When we first meet Clinton, he's already fairly pathetic. He lives in his mom's basement, where he watches "Who's the Boss?" while making his own line of action figures. Then his cat dies, and Clinton loses it. He bypasses local Sheriff Hoyle (J.K. Simmons) and launches an investigation that leads him to question everyone, including Greta (Nikki Reed), a woman with a mysterious past and a missing Russian blue, and Ford (Greg Kinnear), a suspiciously chipper local businessman.
For a while, Clinton simply looks unhinged. He whines persistently about how Mouser "was my best friend," a claim that any pet-owner knows isn't that crazy. But Clinton isn't just an animal lover: he's a nerd, which in the eyes of the movie makes him developmentally deranged and hyper-jumpy, too. Almost everyone else in "Murder of a Cat" dismisses Clinton for that reason: he is, as a local paper puts it, a "harmless oddball." He talks excitedly about gathering clues, interrogating suspects, and protecting Greta with bottomless reserves of boyish zeal. But because nobody in the film but Greta believes in Clinton's cause, his quirky behavior often manifests in shrill pleas that fall on unsympathetic deaf ears.
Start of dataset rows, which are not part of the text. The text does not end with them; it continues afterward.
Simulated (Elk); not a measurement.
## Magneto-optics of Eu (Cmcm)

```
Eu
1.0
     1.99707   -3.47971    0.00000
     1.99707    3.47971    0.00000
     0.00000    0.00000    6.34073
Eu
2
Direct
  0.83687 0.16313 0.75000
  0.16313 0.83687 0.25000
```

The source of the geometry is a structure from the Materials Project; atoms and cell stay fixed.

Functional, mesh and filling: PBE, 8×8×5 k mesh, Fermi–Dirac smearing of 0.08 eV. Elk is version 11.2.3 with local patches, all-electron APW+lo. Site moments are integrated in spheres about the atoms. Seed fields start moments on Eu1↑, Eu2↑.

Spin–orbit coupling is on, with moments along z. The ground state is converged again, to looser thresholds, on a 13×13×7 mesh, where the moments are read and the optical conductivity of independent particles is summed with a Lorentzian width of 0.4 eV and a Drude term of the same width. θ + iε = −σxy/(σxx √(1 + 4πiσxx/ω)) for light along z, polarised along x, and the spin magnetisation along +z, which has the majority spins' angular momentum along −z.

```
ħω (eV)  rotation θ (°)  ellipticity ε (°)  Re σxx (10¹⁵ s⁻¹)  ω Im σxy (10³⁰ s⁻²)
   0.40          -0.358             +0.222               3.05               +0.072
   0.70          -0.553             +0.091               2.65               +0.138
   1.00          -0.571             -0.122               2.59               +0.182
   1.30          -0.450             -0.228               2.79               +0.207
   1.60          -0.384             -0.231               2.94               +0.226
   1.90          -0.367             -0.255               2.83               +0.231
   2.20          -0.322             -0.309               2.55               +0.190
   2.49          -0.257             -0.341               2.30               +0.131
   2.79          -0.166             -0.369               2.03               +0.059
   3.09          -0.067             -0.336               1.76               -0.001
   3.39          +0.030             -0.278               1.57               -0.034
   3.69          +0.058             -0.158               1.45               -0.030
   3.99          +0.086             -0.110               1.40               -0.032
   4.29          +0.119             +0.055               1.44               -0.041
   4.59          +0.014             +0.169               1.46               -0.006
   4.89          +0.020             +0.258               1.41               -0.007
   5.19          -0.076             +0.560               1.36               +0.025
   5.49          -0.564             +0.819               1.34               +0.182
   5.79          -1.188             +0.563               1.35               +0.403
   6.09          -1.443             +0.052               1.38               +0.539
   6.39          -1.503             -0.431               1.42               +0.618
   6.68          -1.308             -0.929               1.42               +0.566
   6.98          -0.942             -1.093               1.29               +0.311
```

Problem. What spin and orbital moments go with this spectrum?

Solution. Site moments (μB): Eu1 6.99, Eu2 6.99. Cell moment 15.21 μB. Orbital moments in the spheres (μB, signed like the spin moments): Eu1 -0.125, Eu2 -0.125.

Since Clinton's character-defining desperation is the thing that keeps both his character's search, and the film's plot moving forward, "Murder of a Cat" often feels like it's treading water. Kranz's performance is a little too schticky, though his role is essentially a one-note joke. What really rankles is that Greene and her co-creators don't fully exploit the fact that Clinton is a comic foil in his own story. Amateur gumshoes are supposed to be reactive by nature since clues come to them, not the other way around. But everyone tiptoes around Clinton, and that leaves Kranz stranded without good material. The film's plot consequently feels like a very bland character's search for a personality.
In this light, Hoyle and Edie (Blythe Danner), Clinton's mom, are both especially disappointing. They constantly restore order to Clinton's world, making every false move he makes feel completely safe. Their kind indifference speaks to how unproductively likable Clinton is. He's completely harmless, and everyone knows it, even Hoyle, who humors Clinton throughout the film, and rarely ever complains. Clinton glides from one episode to the next, and never encounters any real obstacles, just more dots that he can connect in his own time.
But remember: Clinton is, based on his behavior, supposed to be pathetic. He even says as much when he explains to Greta in one of the film's best lines that he always wanted to be a detective: "I used to run around in tighty-whities and a trench-coat and interrogate strangers. I was 15." That's a funny line, but Kranz is off-camera when he delivers it, suggesting that Greene couldn't bear to film her lead protagonist debasing himself that much. If Clinton's creators aren't committed to taking the wind out of his sails, then they shouldn't have killed his cat in the first place.